Become proficient at fishing jigs and you can pull bass from the Island’s kettle hole lakes all season long.
I have been fishing kettle hole lakes for largemouths my entire life here on Long Island. They are normally full of life, deeper than most ponds and have an ample supply of quality bass in them. Before we get into the ins and outs of kettle hole bassin’ let’s explore what exactly kettle hole lakes are, and why theyare, in my opinion, so attractive to bass and other species of fish on Long Island.
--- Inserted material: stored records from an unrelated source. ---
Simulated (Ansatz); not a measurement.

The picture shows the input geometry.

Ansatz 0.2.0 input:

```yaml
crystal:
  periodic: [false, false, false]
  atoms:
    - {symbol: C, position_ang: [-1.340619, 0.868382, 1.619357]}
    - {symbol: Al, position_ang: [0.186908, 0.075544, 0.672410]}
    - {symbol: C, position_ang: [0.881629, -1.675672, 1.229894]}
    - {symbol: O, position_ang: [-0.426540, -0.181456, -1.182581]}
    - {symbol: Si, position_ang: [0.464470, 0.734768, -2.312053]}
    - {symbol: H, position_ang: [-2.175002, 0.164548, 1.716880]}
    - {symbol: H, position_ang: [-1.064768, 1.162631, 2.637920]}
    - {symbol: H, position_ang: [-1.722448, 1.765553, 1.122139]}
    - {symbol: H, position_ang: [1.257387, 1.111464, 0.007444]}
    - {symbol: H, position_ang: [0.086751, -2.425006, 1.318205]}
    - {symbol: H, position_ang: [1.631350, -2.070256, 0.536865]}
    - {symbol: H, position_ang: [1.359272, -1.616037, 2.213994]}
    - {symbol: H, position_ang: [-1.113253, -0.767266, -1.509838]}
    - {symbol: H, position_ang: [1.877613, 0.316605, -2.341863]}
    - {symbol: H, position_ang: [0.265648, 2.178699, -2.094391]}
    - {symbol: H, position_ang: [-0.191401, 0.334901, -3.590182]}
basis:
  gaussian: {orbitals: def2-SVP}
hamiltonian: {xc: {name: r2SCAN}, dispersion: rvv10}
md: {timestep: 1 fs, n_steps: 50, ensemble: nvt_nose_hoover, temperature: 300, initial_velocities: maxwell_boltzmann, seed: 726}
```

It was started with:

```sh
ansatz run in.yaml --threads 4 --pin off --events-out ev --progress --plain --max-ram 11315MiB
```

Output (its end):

A kettle hole is basically a somewhat round lake that was formed as glaciers melted and then were filled by rain water or underground springs. They began as a large piece of ice that broke away from the edge of a retreating glacier. This large chunk of ice was covered with sediment,became partially buried and after the ice melted, it left a hole. The reason these lakes are usually round is ice melts evenly and usually in a spherical shape. However, distorted or branching depressions can result from irregular ice masses. Kettle holes on Long Island can be deep, as evidenced by our largest, Lake Ronkonkoma, with depths in excess of 65 feet. Kettle hole lakes can be as small as 15 feet and up to eight miles in diameter. Although this article is about Long Island’s kettle holes, these types of lakes are common in Wisconsin, Minnesota and New England as well.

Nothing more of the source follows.